Blurb
The best-selling author of The Martian returns with an irresistible new near-future thriller – a heist story set on the moon.
Jazz Bashara is a criminal. Well, sort of. Life on Artemis, the first and only city on the moon, is tough if you’re not a rich tourist or an eccentric billionaire. So smuggling in the occasional harmless bit of contraband barely counts, right? Not when you’ve got debts to pay and your job as a porter barely covers the rent.
Everything changes when Jazz sees the chance to commit the perfect crime, with a reward too lucrative to turn down. But pulling off the impossible is just the start of her problems, as she learns that she’s stepped square into a conspiracy for control of Artemis itself – and that now her only chance at survival lies in a gambit even riskier than the first.

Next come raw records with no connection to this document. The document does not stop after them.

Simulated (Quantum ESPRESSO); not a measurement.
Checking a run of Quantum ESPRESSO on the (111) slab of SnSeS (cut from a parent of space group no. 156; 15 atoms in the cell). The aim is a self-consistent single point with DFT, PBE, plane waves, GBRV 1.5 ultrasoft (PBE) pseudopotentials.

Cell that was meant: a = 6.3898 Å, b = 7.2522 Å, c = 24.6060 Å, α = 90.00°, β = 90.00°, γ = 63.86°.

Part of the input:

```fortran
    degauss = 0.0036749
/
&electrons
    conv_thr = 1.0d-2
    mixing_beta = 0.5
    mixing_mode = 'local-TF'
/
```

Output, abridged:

Bringing to life Weir’s brash, whip-smart protagonist in the audiobook is actress Rosario Dawson (Marvel’s The Defenders, Sin City, Death Proof). With the breathless immediacy of one realizing they’re one cracked helmet visor away from oblivion, Dawson deftly captures Jazz’s first-person perspective – all while delivering sarcastic Weir-ian one-liners and cracking wise in the face of death. And with a cast of diverse characters from all walks of life calling Artemis home, Dawson tonally somersaults to voice Kenyan prime ministers, Ukrainian scientists, and Saudi welders. It’s a performance that transports listeners right alongside Jazz, matching her step for step on every lunar inch of her pulse-pounding journey.

Review
This was my third Andy Weir book. I liked The Martian. I loved Project Hail Mary. Artemis? Meh.
Yeah, meh.
Ultimately, Artemis is about a terrorist for hire who is, at best, a clever little brat. This is suppose to be a doing wrong things for the right reasons tale, but I never could get into it as such. It might have been easier if the “down on her luck” lead was not down on her luck by her own choosing. It wasn’t luck at all. It’s tough to be pro story when you are not pro protagonist in a story that is not written as an anti-hero.
This was not Weir’s A game. Probably not even a B. Dawson’s reading was a saving grace, lifting it to a C.